Zero Trust: The security model you should (not?) implement now
Do you trust us? Or do we trust you? Zero Trust means never trust, but always verify. This is probably only of limited use as a life philosophy, but it could look different in IT. Let’s take a look.
Behind the concept of Zero Trust security
Zero Trust is a security model. It does a great job securing IT infrastructures and data for digital transformation. This security is absolutely essential if an organization wants to survive in our modern world.
The Zero Trust model was developed in 2010 to provide an effective response to the growing pressure to better protect enterprise systems and data. Leaks and attacks are becoming more sophisticated and their impact more extensive. It’s a development that is – or should be – concerned by every CISO and IT executive.
The concept has been the talk among IT security for some time now, and the hype is not slowing down. The debate over what Zero Trust means for a modern enterprise and how to implement it is one of the most frequently discussed topics of all.
Even though things have become a bit clearer over time, there is still a lot of confusion: Why Zero Trust? How to implement Zero Trust? What are the Zero Trust benefits for an organization?
The power lies in balance
Zero Trust is about not trusting something just because it is within your network boundaries. This would be the approach of a city in the Middle Ages: you build a huge wall around it and make a few holes in it (the city gates) that are guarded. Once inside, you can move around freely.
Zero Trust turns this view around and says every time you would like to do certain things, you have to get re-verified. Even inside the city walls.

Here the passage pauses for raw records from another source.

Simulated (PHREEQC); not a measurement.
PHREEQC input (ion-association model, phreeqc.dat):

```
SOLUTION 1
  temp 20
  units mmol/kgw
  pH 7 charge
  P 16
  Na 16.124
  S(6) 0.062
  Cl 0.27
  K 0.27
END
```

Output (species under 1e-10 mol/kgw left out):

The idea behind this is not to get rid of the old-fashioned firewall, but to increase security within the network. It’s about the balance between the inside and the outside. “Bring balance to the Force, not leave it in darkness,” as Jedi Master Obi-Wan Kenobi said. It’s about making authorization and access decisions based on what you know about the users and the devices (!) that operate within the network.
The core principles of Zero Trust security model
The Zero Trust approach is holistic and relies on several principles and technologies.
Continuous monitoring and validation
According to the security philosophy of the Zero Trust model, potential attackers exist both inside and outside the enterprise network, so no users or devices should be automatically trusted, but instead, require continuous validation.
Least Privilege Access
Users and computers should only receive as much access as they really need. No more. And of course, no less. This is where Obi-Wan Kenobi’s advice often runs into difficulties when applied in practice. In order to implement the least privilege principle, careful management of user permissions is necessary, and maintaining the balance is costly. Technologies such as VPN, for example, are poorly suited to least privilege approaches to authorization.
Device access control
We’ve already touched on this: The digital identities that access infrastructures and data are no longer just users. The Zero Trust model requires tight controls on device accesses and has to ensure that every server, application, and “thing” on the Internet of Things has been authorized and not compromised. In this way, the Zero Trust approach to security helps to prevent leaks while the network’s attack surface can be significantly minimized.
This refers to a division of security perimeters into small zones to provide separate access for individual parts of the network. In this case, a user or device that has access to one of these zones cannot access any of the other zones without separate authorization.
Multi-factor authentication is considered a core principle of the Zero Trust security model and means that more than one proof is required to authenticate a user. Entering a password is not enough to gain access.
How to implement the Zero Trust model in your organization
It’s not always clear where to start. Some look at the concept and might think, “Well, we’re already doing half of that,” if they’re already using a reverse proxy, for example.
Still, others see Zero Trust as a huge task and succumb to the impression that they have to implement everything at once. Of course, this is not the case. Zero Trust is a journey, and like any journey, it consists of small steps. The first “quick wins” are surprisingly quick and easy to achieve. Cue multi-factor authentication, for example.
Dedicated organizations have their own challenges, so there is no magic checklist that will ensure a smooth implementation of Zero Trust. However, according to experts, many organizations already fulfill parts of Zero Trust. Developing a Zero Trust infrastructure is not just about implementing the individual technologies, but more importantly, it’s about enforcing the idea that nothing and no one will be granted access until it has been proven that they can be trusted. Again and again.
Is the Zero Trust Security model right for you?
Well, it’s definitely recommended for any company that works with the cloud in any way, because then things aren’t within its boundaries anyway – they simply have no boundaries. Not only cloud-first but also small businesses should consider a Zero Trust implementation since they don’t have data centers.
The Zero Trust model represents a significant departure from traditional approaches that follow the principle of “check once, trust after.” It requires organizations to continuously verify that a user and their device have the correct permissions and attributes (this is where the identity management tool comes in).
In summary, Zero Trust requires ongoing effort and there are some Zero Trust challenges to be faced along the way. As a result, organizations have not been able to fully implement it, says Kieran Norton, principal partner in Deloitte’s Cyber Risk Services Practice. But that doesn’t mean you shouldn’t try it, especially for digital long-term survival.